Thursday, September 21, 2006

Of the devil, the Terminator, and the choir boy


Hugo Chávez, in a speech to the UN, called Bush “the devil.” And your point is?

Wolf Blitzer interviewed the devil today. The horned one reversed his position, I guess, about whether we would send troops into Pakistan if we knew where Osama bin Laden was, without the “invitation” he said just a couple of days ago that Pakistan as a “sovereign country” would have to issue before we’d do that. Musharraf has voiced some objections. (Update: ah, Georgia10 at Daily Kos asks the question I was wondering: how is it after five years there isn’t some sort of agreement about what happens if bin Laden is found?)

Wolfie asked Chimpy if Iran would nuke Israel if it had nukes. Bush responded that he believes everything that everyone tells him without reservation, which is why he has the world’s largest collection of magic beans:
Wolf, my judgment is you’ve got to take everybody’s word seriously in this world. Again, you can’t just hope for the best. You’ve got to assume that the leader, when he says that he would like to destroy Israel means what he says. If you take -- if you say, well, gosh, maybe he doesn’t mean it, and you turn out to be wrong, you have not done your duty as a world leader.
Now you know what the duty of a world leader is.

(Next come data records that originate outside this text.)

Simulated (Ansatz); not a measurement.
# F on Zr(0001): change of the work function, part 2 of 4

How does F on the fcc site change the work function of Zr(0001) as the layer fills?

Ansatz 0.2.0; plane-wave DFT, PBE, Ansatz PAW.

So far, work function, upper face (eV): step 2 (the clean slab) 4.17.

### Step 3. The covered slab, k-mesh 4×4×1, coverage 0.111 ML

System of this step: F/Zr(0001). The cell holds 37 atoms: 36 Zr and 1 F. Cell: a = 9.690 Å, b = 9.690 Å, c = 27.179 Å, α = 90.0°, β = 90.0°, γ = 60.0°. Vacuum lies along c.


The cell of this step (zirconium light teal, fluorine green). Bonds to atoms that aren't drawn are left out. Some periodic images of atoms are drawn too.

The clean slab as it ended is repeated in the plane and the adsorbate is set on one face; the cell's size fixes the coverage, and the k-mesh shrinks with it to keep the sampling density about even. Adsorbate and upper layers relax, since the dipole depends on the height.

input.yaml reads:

Here in California, inept gubernatorial candidate Phil Angelides is running this inept ad every 12 minutes on every channel against inept governator Ahnuuuld. Governor Terminator’s policies are almost uniformly opposed by the California voters, but the only thing Angelides is calling him out for is chanting “George W. Bush” while wearing an ugly green tie.



British Home Secretary John Reid imparted some helpful advice to Muslim parents: check your children for the “tell-tale signs” of brainwashing.

The official US response to the Thai coup is to say that coups are bad, and to ask that “democratic elections be held as soon as possible, which is a commitment military officials have made.” To call for elections but not for the return of the elected prime minister is to give de facto support to the coup. The State Dept spokesmodel kept repeating that the coup leaders should live up to their commitments to restore democracy, but this formulation suggests that they have some sort of right to make any commitment about the form of government of Thailand, that they are legitimate actors, which they are not.

The British soldier convicted of a war crime in Iraq (Corporal Payne, can’t make this shit up) punched civilians in different body parts to elicit screams and groans. He called this his “choir,” and played it for anyone who visited the detention center, including total strangers. His confidence in his impunity might have been correct, had he not beaten a prisoner to death as well.